To change tack slightly I want to show you a couple of photos of the venue. It was an old hotel, at least the part I spent most of my time in. The location was pretty isolated for Japan. But it looked over, not just Mt Fuji, but out to sea as well. 

More especially, you could look out to sea from the shared Japanese bath. Huge floor to ceiling windows on the seventh and eighth floors (one floor per sex). Can you see the windows in the photo? Awesome, but at night it was best to stay away from the window while bathing!

I had a traditional Japanese room. No toilet or bathroom in your room, because of course you want to go and luxuriate in a huge bath with everyone else (toilet was less glamorous and just down the hall like at college). This truly has taken some time (like 11 years) to get used to, but I can say that I enjoy a good Japanese ofuro every now and then. Yesterday's was particularly luxurious. In the changing area there were massage chairs (for a price) and a whole row of mirrors and chairs with all sorts of lotions and potions, hair dryers, etc. that guests were free to use.

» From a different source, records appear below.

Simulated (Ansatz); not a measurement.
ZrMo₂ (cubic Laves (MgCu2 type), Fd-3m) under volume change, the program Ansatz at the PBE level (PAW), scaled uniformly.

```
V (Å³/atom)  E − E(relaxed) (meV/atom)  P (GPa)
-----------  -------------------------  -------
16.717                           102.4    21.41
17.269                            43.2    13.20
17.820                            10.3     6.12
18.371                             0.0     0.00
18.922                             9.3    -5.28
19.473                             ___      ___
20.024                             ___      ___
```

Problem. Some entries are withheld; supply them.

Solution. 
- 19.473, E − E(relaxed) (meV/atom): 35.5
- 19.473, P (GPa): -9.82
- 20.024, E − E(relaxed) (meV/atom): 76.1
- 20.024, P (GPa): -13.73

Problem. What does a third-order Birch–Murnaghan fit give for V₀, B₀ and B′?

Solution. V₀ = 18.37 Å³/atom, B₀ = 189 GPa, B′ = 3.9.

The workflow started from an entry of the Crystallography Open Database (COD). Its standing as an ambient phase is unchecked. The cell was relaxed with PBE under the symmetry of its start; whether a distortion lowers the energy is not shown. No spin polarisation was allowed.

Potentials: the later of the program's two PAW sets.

In the bath itself there was the usual row of hand-held showers where you use soap and cleanse yourself before hoping in the communal bath. Then the bath was so lovely. Nice view! HOT, but with places where you could sit in bubbling water or still water or with jets pointed at your back. If you got too hot you could slip over to the chilly bath. If you weren't hot enough you could mosey on into the sauna. I came back to my room beautifully relaxed.

But this post has gone on long enough. Nearly bed-time. And tomorrow I'm going to have to get back into the urgent things on my calendar as well as do some follow-up on some networking that I did during my time away.